I’m troubleshooting now, with help from Jim at Flux.
The Beambox’s door sensor is indeed a reed switch where I thought it should be, and while I could have overridden it with a magnet, I needed a way to tell whether the state-toggling was registered by the software. It turns out that the first indicator in the Maintain interface tells us this.
Having now stared at that indicator for a while, I think it’s a top-down view of the Beambox. It is too abstract for me to be sure. But it does respond when I hold a strong magnet near the reed switch. In fact, it responds when I put the disc magnets in a suitable spot. And it responds even when I pick a spot by the magnet that’s meant to activate the reed switch.
So it looks like I now have a good use for those little disc magnets, or perhaps I’ll go find a thin, strong magnet that can be secured more firmly. What might be wrong? It is hard to be sure without opening the Beambox up, but I am guessing that the reed switch might have moved out of place during shipping—possibly also what happened to the workspace LED sleeve.

Doing this activates the door sensor. 
This activates it, too—in a more useful way.
About the cooling pump: Jim advised it has a blue LED that turns on when it runs. The light is visible through the reservoir, like this:

As you see, the pump’s light is activating, and I’m hearing the pump run. But do you see that bubble in the feed tube? That makes a sudden small jump when the pump starts, but it doesn’t get any further. I tried sucking the air out in case a bubble was preventing the flow, and this is all the air that was left. (I released the laser tube, and tilted it so the air could get out, while I backfilled at one end and sucked at the other.)

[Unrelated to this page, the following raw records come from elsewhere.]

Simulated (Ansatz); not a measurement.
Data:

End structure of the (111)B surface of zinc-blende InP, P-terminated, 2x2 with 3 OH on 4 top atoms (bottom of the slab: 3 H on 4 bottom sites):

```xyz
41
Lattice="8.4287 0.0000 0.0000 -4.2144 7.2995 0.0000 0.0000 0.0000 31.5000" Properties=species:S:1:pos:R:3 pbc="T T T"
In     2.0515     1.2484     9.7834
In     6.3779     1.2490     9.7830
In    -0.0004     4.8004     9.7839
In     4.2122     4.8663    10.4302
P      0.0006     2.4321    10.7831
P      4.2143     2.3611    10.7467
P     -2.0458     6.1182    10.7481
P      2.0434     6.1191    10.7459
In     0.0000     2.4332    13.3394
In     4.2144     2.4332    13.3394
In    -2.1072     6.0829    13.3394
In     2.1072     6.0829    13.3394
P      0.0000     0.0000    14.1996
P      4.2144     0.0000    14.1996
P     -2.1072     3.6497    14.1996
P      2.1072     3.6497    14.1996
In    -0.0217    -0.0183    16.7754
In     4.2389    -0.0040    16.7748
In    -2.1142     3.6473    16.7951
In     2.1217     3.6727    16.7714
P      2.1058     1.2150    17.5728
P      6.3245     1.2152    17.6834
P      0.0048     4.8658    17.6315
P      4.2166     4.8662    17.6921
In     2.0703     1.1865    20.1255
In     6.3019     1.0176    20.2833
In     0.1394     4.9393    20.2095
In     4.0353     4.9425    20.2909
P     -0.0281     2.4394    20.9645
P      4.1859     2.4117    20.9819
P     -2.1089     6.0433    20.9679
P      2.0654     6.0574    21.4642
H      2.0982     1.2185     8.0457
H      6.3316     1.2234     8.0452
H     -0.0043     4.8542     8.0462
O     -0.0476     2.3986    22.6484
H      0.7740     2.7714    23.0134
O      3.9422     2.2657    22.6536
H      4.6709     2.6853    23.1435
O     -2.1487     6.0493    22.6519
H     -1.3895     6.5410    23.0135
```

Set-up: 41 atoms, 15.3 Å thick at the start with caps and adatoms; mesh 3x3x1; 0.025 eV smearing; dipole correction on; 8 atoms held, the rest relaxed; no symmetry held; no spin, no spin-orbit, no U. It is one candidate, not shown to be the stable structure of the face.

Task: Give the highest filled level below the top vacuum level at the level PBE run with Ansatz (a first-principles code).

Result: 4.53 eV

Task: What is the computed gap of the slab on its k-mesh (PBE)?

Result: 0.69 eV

While the water isn’t flowing, the jacket is at least full now, and the door sensor is activated, so I thought I’d try a few laser pulses just to confirm that the laser is lasing. And it is! So there is some reassuring good news about my new Beambox.
With some luck, there will be something simple and easy that I need to do to get the pump running and then we can get onto some actual cutting. I’ve already drawn up a vector file to measure kerf width, but I will leave writing about that until the machine is ready to get working.